On Tuesday, Secretary of State John Kerry visited French President Francois Hollande to show American support to the French government.
Unfortunately Kerry then proceeded to undermine his message with comments to the media that showed monumental diplomatic incompetence.
Talking about the January terrorist attack in Paris on the satirical French magazine Charlie Hebdo, Kerry suggested that there was a “rationale” for that assault (unlike Friday’s attacks in Paris).

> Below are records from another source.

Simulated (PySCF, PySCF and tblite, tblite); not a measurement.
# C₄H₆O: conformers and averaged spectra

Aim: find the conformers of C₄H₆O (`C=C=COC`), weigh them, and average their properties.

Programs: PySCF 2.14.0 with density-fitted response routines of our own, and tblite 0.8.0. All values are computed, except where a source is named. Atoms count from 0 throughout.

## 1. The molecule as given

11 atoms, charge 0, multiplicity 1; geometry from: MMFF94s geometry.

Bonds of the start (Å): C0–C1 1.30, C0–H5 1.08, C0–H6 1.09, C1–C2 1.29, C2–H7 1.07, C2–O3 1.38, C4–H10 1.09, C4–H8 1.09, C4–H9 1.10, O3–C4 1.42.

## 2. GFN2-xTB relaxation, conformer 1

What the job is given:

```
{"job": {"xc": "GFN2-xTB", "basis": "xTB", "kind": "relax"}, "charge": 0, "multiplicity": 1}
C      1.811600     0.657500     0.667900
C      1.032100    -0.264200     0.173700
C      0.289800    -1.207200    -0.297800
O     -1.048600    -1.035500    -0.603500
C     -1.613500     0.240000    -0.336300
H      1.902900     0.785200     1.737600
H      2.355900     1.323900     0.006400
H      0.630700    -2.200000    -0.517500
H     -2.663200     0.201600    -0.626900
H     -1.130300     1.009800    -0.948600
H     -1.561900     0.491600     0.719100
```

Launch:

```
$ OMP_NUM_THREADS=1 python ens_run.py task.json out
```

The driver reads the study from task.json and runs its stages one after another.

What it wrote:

“There’s something different about what happened from Charlie Hebdo, and I think everybody would feel that,” Kerry said in Paris, according to a transcript of his remarks. “There was a sort of particularized focus and perhaps even a legitimacy in terms of — not a legitimacy, but a rationale that you could attach yourself to somehow and say, OK, they’re really angry because of this and that.”
To talk about “legitimacy” or “rationale” for a cowardly attack of terror on working journalists, whose only weapons were their pens and their wits, is to call into question the rights of a free press, or free speech itself.
It’s true that Charlie Hebdo does not pull any of its punches with its cartoons – often taking aim at religious figures including the Prophet Mohammed – but that does not mean there is any “rationale” to explain the heartless attack against the publication.
What is apparent is that Charlie Hebdo obviously makes Obama administration officials uncomfortable. Kerry’s insensitive remarks are in fact consistent with the Obama administration’s initial response to the slaughter of the Charlie Hebdo journalists by armed Islamist terrorists.
While 40 world leaders, including David Cameron, Angela Merkel, Vladimir Putin, and Benjamin Netanyahu, gathered in Paris on Jan. 12 to march with millions of French after the Charlie Hebdo attacks, the one glaring absence was President Obama.
Nor could Kerry make it, and although Attorney General Eric Holder was in Paris, he didn’t attend either.
The following week, however, Kerry sheepishly showed up in Paris, bringing with him none other the singer James Taylor. Taylor serenaded the French with “You Have a Friend in Me,” which must have sounded singularly unconvincing to French ears – since actions speak louder than a James Taylor song.
The fact is that U.S. intelligence services and police are working with the French, the British and other Europeans to contain the threat of militant Islam to our homelands. Yet, the president of the United States and his secretary of state, by their ingrained political correctness and fear of appearing anti-Muslim in any way shape or form, have potentially undermined old and important U.S. alliances – in this case with France.
An apology from Kerry, at the very least, would be in order at this time.